Indaver must pay costs of withdrawn incinerator legal challenge
A COMPANY must pay the legal costs of a residents group and of An Bord Pleanala over its challenge to a refusal of permission for a waste incinerator, the High Court has ruled.
The conduct of Indaver NV, trading as Indaver Ireland, in its action over being refused permission for the incinerator in Co Cork amounted to an abuse of process, High Court president Mr Justice Nicholas Kearns said.
Indaver withdrew its judicial review challenge on the eve of hearing last October.
Mr Justice Kearns said its conduct of the case allowed the legal costs of the Board and residents escalate almost as if the case was going to full hearing.
And while Indaver would ordinarily be protected under Planning & Development Act 2000 from a costs order against it, the court would apply a special provision of that Act permitting an award of costs against a party due to the manner in which it conducted proceedings, he ruled.
That provision encompasses unnecessary prolonging of proceedings when the party no longer has a bona fide belief in its case, he said.
That provision was inserted following a European Court of Justice finding in 2009 that Ireland had failed to fulfil certain "access to justice" measures aimed at ensuring it is not prohibitively expensive for the public to seek judicial review regarding major development projects with potential to seriously affect the environment.
CHASE (Cork Harbour Alliance for a Safe Environment) participated in the planning process concerning Indaver's application and the judicial review action "at very great personal and financial cost to its members and the communities supporting it", Mr Justice Kearns said.
Bord Pleanala had refused permission in June 2011 for the hazardous and non-hazardous waste-to-energy facility proposed by Indaver for Ringaskiddy.
Indaver initiated judicial review against the Board in July 2011, CHASE was joined as a notice party in October 2011 and the case was listed for hearing on October 23rd 2012.
In its action, Indaver claimed material changes to the waste management plan for Co Cork occurred before Bord Pleanala refused permission but those changes were not taken into account by the Board.
On October 12, 2012, it indicated it was seeking a waste management plan evaluation referred to in Council minutes of September 2012.
The Board claimed the judicial review was an attempt by Indaver to persuade the Board the policy context favoured a grant of permission when Indaver could have achieved the same outcome by making a fresh application for permission.
Indaver had confirmed it intended to lodge a third application for permission for the incinerator development and in August 2012 asked for pre-application consultations with the Board.
The Board replied Indaver should bring a fresh planning application if it considered the context had changed but Indaver did not do so until the eve of hearing.
The Board alleged Indaver, from the time the Board filed its opposition to the case in February 2012, had no intention of continuing with its case. Mary O'Leary of CHASE claimed it did not have the resources to actively participate in the process surrounding a third planning application by Indaver.

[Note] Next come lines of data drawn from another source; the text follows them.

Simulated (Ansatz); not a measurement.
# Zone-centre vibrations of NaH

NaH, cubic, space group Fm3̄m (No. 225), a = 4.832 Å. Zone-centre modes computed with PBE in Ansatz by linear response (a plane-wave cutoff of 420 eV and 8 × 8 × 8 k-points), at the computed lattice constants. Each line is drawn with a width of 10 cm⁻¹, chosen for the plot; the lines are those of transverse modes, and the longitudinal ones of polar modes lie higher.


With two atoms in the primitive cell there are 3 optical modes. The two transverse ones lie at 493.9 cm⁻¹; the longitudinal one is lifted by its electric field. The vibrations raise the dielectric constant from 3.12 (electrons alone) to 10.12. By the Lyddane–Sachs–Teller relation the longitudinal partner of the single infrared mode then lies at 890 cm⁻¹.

Yesterday, Mr Justice Kearns found Indaver delayed in applying for an adjournment of the case on grounds "supposedly new evidence" had come to light - a waste management plan evaluation document referred to in
minutes of Cork Co Council in September 2012. That evaluation document later became the reason for withdrawing, not continuing, the action, he said.
He found Indaver prolonged the case without intending to continue it and withdrew it "at the last moment". Indaver had no bona fide belief in the case after September 10, 2012, and its conduct of the case after that "can only be seen as an abuse of the court process", he found.